5. While a repeated measures ANOVA was used for the overall inter-group test, the Calculations and Statistics section indicates that a paired t-test would be used to conduct comparisons between pairs of shoes on the same subjects. However, there is no indication of a planned correction for multiple comparisons, nor is there a presentation of these results.
6. Figure 1, the presentation of VO2 per group, suggests a trend in declining VO2 from the control, to the 4mm to the 0mm. In conjunction with the lack of an a priori power/sample size, this suggests that there might be real differences that could not be detected due to a very small sample size.
7. Table 2 presents a summary of shoe weights for each type of shoe, with what appears to be a meaningful reduction in weight from the control to the 4mm to the 0mm shoes. However, there is no formal statistical test of the differences, to know if the difference was significant.

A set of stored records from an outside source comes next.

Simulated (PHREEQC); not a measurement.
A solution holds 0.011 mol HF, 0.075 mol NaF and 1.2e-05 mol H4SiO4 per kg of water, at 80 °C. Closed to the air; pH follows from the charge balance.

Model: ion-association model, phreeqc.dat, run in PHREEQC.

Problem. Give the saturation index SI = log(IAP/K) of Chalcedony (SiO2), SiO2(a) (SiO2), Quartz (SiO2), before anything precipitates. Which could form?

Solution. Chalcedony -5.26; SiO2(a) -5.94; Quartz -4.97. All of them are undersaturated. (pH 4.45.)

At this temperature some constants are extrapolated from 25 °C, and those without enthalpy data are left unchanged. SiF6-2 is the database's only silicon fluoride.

What kind of appropriate and experienced oversight did this undergrad have in terms of the study design and conduct? I hate to be hard nosed, but It was seriously lacking.
I hate to say it Craig, but this paper suffers from serious methodology and content accuracy issues and is worthless in terms of adding to the debate. Indeed, it is worse, because uninformed people will use it as a demonstrative example of the lack of benefit of lower weight shoes vis-a-vis running economy.
Thanks and regards,
Marc
Thanks Marc! Good analysis! I was not trying to be too hard on it as it was an undergraduate project. But, you are right:
The same can be said about most of the barefoot vs running shoe economy study’s which is why the water is still muddy on this topic.
Thanks Craig. Honestly, I am not sure that I would be too easy on them. It was a senior thesis and they knew enough to use a repeated measures ANOVA versus a independent groups ANOVA and also to randomize the sequences of the 3 conditions for each subject to avoid bias, which is the right way to do what is essentially a single sample cross-over study. That’s well beyond statistics 101. They got some things right.
A key problem that I have with this particular study and which caught my eye was the lack of quality in the thesis itself, which suggests a certain level of carelessness, which then has to make you wonder about the integrity of the rest of the design and conduct of the study. I am not an academic so not sure how their professor might grade this, but if they were to come to me with this study as an example of their research work, with those kinds of typos and errors, they would not have gotten an interview.
That all being said, a big problem with many of these studies, including this one, is that they are terribly underpowered. That leads to problematic conclusions that cannot be replicated by others. That in turn leads to conflicting results and the confusion and muddying of the waters that you mention, because of the high probability of Type I and Type II errors. In the case of the former, if a significant finding is observed, the likelihood is that the effect size is substantially overestimated. These studies do nothing to advance our knowledge, albeit they may serve the interests of the authors in meeting their professional needs to get published, more often than not, in journals that have weak peer review processes.
There was a recent article in Nature that covers the issue of underpowered studies that you might find interesting:
Power failure: why small sample size undermines the reliability of neuroscience
http://www.nature.com/nrn/journal/vaop/ncurrent/full/nrn3475.html
along with a commentary by one of the authors:
Unreliable neuroscience? Why power matters
http://www.guardian.co.uk/science/sifting-the-evidence/2013/apr/10/unreliable-neuroscience-power-matters
There was also some general media coverage of the Nature paper here:
http://www.theregister.co.uk/2013/04/12/brain_science_low_power_junk/
Thanks again Craig!
I’m assuming this was not published in a peer-reviewed journal, and if that’s the case I would cut them a lot of slack. Having supervised many, many undergraduate research projects over he past ten years the goal is typically not academic perfection, but rather getting completely inexperienced students some idea of what conducting a research project is like. In some sense the results are secondary to the process, which is learning how to do independent research.
Occasionally you get a group of students who do a good enough job that you can publish a study in a peer reviewed journal, but that’s only happened once in ten years for me. As such, I wouldn’t make much of this study unless it is in a journal, if for no other reason than the research advisor might well know that it’s not of high enough quality to go through that process. Peer review has its problems, but it’s a hurdle that blocks some stuff at the door.
More and more institutions are putting undergraduate projects online for greater availability, despite the issues with that level of research. I getting a lot more in my alerts. They have to be interpreted for what they are. Obviously there are dangers involved in the reading, interpretation and appraisal of research (of whatever level) by those who are not familiar with the reading, interpretation and appraisal of research.